$\mathcal{H}$ : real Hilbert space with inner product $(\,,\,)$ and norm $||\,||:=(\,,\,)^{1/2}$
Let $D$ be a linear subspace of $\,\mathcal{H}$ and $\mathcal{E}$ : $D\times D\to \mathbb{R}$ a bilinear map. For $\alpha\geq0$ we set
$\mathcal{E}_{\alpha}(u,v):=\mathcal{E}(u,v)+\alpha(u,v)\quad(\,u,v \in D \times D \,)$
Assume $\mathcal{E}(u,u)\geq 0$ for all $ u \in D $ and $\mathcal{E}(u,u)=0 \Leftrightarrow u=0 $
I want to prove that the following assertions are all equivalent:
$(a)$ $\exists K>0$ s.t. $|\mathcal{E}_{1}(u,v)|\leq K \mathcal{E}_{1}(u,u)^{1/2}\mathcal{E}_{1}(v,v)^{1/2}\quad(\,\forall u, \forall v \in D\,)$
$(b)$ $\forall \alpha>0,\,\exists K_{\alpha}>0$ s.t. $|\mathcal{E}_{\alpha}(u,v)|\leq K_{\alpha} \mathcal{E}_{\alpha}(u,u)^{1/2}\mathcal{E}_{\alpha}(v,v)^{1/2}\quad(\,\forall u,\forall v \in D\,)$
$(c)$ $\forall \alpha>0,\,\exists K_{\alpha}'>0$ s.t. $|\mathcal{E}(u,v)|\leq K_{\alpha}' \mathcal{E}_{\alpha}(u,u)^{1/2}\mathcal{E}_{\alpha}(v,v)^{1/2}\quad(\,\forall u,\forall v \in D\,)$
$(b) \Rightarrow (a)$ is clear. Suppose $(a) \Rightarrow (c)$ is proved, I think assertion $(c) \Rightarrow (b)$ is similarly proved.

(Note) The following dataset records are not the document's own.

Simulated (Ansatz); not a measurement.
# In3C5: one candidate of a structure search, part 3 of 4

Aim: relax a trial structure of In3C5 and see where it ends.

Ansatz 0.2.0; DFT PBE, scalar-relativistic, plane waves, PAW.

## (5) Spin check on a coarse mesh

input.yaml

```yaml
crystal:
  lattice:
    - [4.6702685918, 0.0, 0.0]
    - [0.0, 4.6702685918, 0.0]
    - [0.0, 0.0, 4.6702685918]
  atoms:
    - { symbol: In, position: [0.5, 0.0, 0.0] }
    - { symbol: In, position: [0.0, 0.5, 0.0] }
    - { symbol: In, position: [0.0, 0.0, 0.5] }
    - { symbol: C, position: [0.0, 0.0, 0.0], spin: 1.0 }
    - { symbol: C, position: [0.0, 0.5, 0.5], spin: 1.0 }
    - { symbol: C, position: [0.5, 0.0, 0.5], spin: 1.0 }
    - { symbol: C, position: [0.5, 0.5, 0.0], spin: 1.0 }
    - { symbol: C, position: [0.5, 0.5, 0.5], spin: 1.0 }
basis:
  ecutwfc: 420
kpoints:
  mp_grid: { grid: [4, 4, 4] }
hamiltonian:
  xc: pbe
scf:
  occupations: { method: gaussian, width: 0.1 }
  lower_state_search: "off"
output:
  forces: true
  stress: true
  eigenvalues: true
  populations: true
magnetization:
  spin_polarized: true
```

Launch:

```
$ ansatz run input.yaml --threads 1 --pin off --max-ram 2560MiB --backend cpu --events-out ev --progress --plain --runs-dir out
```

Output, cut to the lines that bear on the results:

Therefore, I tried to prove assertion $(a) \Rightarrow (c) $ as follows:
By definition $\mathcal{E}_{1}(u,v)=\mathcal{E}(u,v)+(u,v)$, assertion (a) can be transformed as follows:
$|\mathcal{E}(u,v)|\leq K \mathcal{E}_{1}(u,u)^{1/2}\mathcal{E}_{1}(v,v)^{1/2}+|(u,v)|$
Also by definition $\mathcal{E}_{\alpha}(u,v)=\mathcal{E}(u,v)+\alpha(u,v)$ and then
$|\mathcal{E}(u,v)|\leq K \mathcal{E}_{1}(u,u)^{1/2}\mathcal{E}_{1}(v,v)^{1/2}+ \left| \frac{\mathcal{E}_{\alpha}(u,v)-\mathcal{E}(u,v)}{\alpha} \right|$
$\left(1-\frac{1}{\alpha}\right) |\mathcal{E}(u,v)|\leq K \mathcal{E}_{1}(u,u)^{1/2}\mathcal{E}_{1}(v,v)^{1/2}+\frac{1}{\alpha}| \mathcal{E}_{\alpha}(u,v)| $
Since $\mathcal{E}_{\alpha}(u,v)$ is inner product, from Cauchy-Schwarz inequality
$\left(1-\frac{1}{\alpha}\right) |\mathcal{E}(u,v)|\leq K\mathcal{E}_{1}(u,u)^{1/2}\mathcal{E}_{1}(v,v)^{1/2}+\frac{1}{\alpha}\mathcal{E}_{\alpha}(u,u)^{1/2}\mathcal{E}_{\alpha}(v,v)^{1/2} $
If $\alpha>1$ then $\mathcal{E}_{1}(u,u)\leq \mathcal{E}_{\alpha}(u,u)$ and $\left(1-\frac{1}{\alpha}\right) |\mathcal{E}(u,v)|\leq \left(K+\frac{1}{\alpha}\right)\mathcal{E}_{\alpha}(u,u)^{1/2}\mathcal{E}_{\alpha}(v,v)^{1/2} $
I can't deal with the case of $\,0<\alpha<1$. Please teach me.
The form ${\cal E}_\alpha(u,v)$ is the sum of two forms: ${\cal E}(u,v)$ which is not symmetric, and $\alpha(u,v)$ which is symmetric. Now, let's exploit Cauchy-Schwarz on the symmetric part to obtain
$$|\alpha(u,v)|\leq \alpha (u,u)^{1/2}\,(v,v)^{1/2}\leq {\cal E}_\alpha^{1/2}(u,u)\,{\cal E}_\alpha^{1/2}(v,v). $$ You should be able to take it from here.